Writer-director-star Cooper Raiff’s Shithouse, with its evident mumblecore influences (Jay Duplass even has a cameo), its soundtrack of morose acoustic string-plucking, and its probing of an adrift young white man’s soul, seems to have arrived in 2020 from an earlier era. But if the film can at times suggest a West Coast-set Garden State, it’s a more emotionally mature, less grandiose examination of young people and their incipient strategies of coping with love and death than Zach Braff’s quirk fest. It captures a certain kind of college experience with a seeming veracity that, on closer examination, might just be Raiff’s devious insight into how we prefer to to imagine our college experiences.
Putting aside charges of nostalgia for now, in an anemic era for college comedies—in all, not a wholly regrettable cultural shift—Shithouse is also very funny, and in a way reliant on how Raiff’s script enhances, rather than distorts, the strange ways that young people talk to each other. Not accustomed to “adulting,” the speech of his 18-to-20-year-olds is peppered with naked observations and frank questions. Even the dopey, alcoholic bro might pipe up with a comment that comically cuts straight to the heart of the matter at hand. When lonely freshman Alex (Raiff) suggests that Maggie (Dylan Gelula) is “playing games” with him, his party-slob roommate, Sam (Logan Miller), replies, with accidental feminist wisdom, “It doesn’t seem like she’s playing games, it just seems like she didn’t want to talk to you.”
The sensitive Alex is a freshman at a mid-sized university in Los Angeles. Arguably unhealthily close to his mother (Amy Landecker) and sister (Olivia Welch)—perhaps an effect, we later infer, from the recent passing of his father—he calls or texts back home to Dallas on the slightest occasion, often inventing crises and people to talk about. His only other apparent comfort is the small stuffed wolf that he’s often seen cradling, onto which he projects his inner dialogue as he wrestles with his social anxieties. The wolf even gets the first line in the film, delivered in subtitle over a close-up of the doll: “College sucks but you’re not even trying.”
That first line turns out to be the coming-of-age lesson that Alex stands to learn from his encounter with Maggie, his sophomore RA. The two spend a night together, wandering the deserted grounds of campus after they both attend and bail on a frat party at “Shithouse” (the origins of its name are never clarified but you can guess). Raiff and Gelula have a seemingly effortless chemistry, containing more of the warmth of friendship than the heat of romance, that sells the idea that the fast bond that develops between the two over the course of a single night (and roughly 40-minute second act) could actually be lasting.

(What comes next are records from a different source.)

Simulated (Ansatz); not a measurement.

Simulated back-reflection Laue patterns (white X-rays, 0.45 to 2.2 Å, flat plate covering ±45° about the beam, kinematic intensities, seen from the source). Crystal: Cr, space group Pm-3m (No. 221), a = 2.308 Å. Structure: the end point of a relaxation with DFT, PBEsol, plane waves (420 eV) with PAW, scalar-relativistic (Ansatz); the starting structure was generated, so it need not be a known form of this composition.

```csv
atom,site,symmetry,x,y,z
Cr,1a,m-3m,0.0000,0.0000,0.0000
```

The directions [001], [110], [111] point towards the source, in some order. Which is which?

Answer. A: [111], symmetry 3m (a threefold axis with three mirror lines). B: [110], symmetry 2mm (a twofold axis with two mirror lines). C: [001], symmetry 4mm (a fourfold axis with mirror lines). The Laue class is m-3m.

In what seems at once an archetypal and fantasy scenario of college’s minor midnight adventures—the ostensible goal is to bury Maggie’s recently departed turtle—Shithouse once again proves to contain a truth about the sociality of youth. Namely, a strong subcurrent in the film is an observation about the alacrity and intensity with which connections are formed, and the extent to which one’s life can feel to change over the course of a weekend. But this works the opposite way, too, of course—what seems an everlasting bond one night can suddenly dissolve the next—and a surprising reversal and overreaction the following day throws what might have been Alex and Maggie’s burgeoning romance into radical, cringe-comic doubt.
A film as essentially kind-spirited as its protagonist, Shithouse builds toward Alex’s realization that his approach to college needs correcting by dedicating its second half to his discovery that the people around him whom he’s dismissed are, in fact, real people. But there’s a cleanness to this growth that feels, on reflection, distinctly un-college-like. By the end of the film, Alex will be able to articulate exactly what his problem was, and decide upon the actions—even taking up exercise, a cliché that Maggie only semi-seriously tosses out as a suggestion for managing his anxiety—that he needs to take to, well, come of age, thus steering Shithouse toward its obligatory happy ending. To a great extent, then, like so many romantic comedies, Raiff’s film is a nostalgic refraction of commonly shared experience. In the end, it excels at capturing the emotional substance of what we think we remember.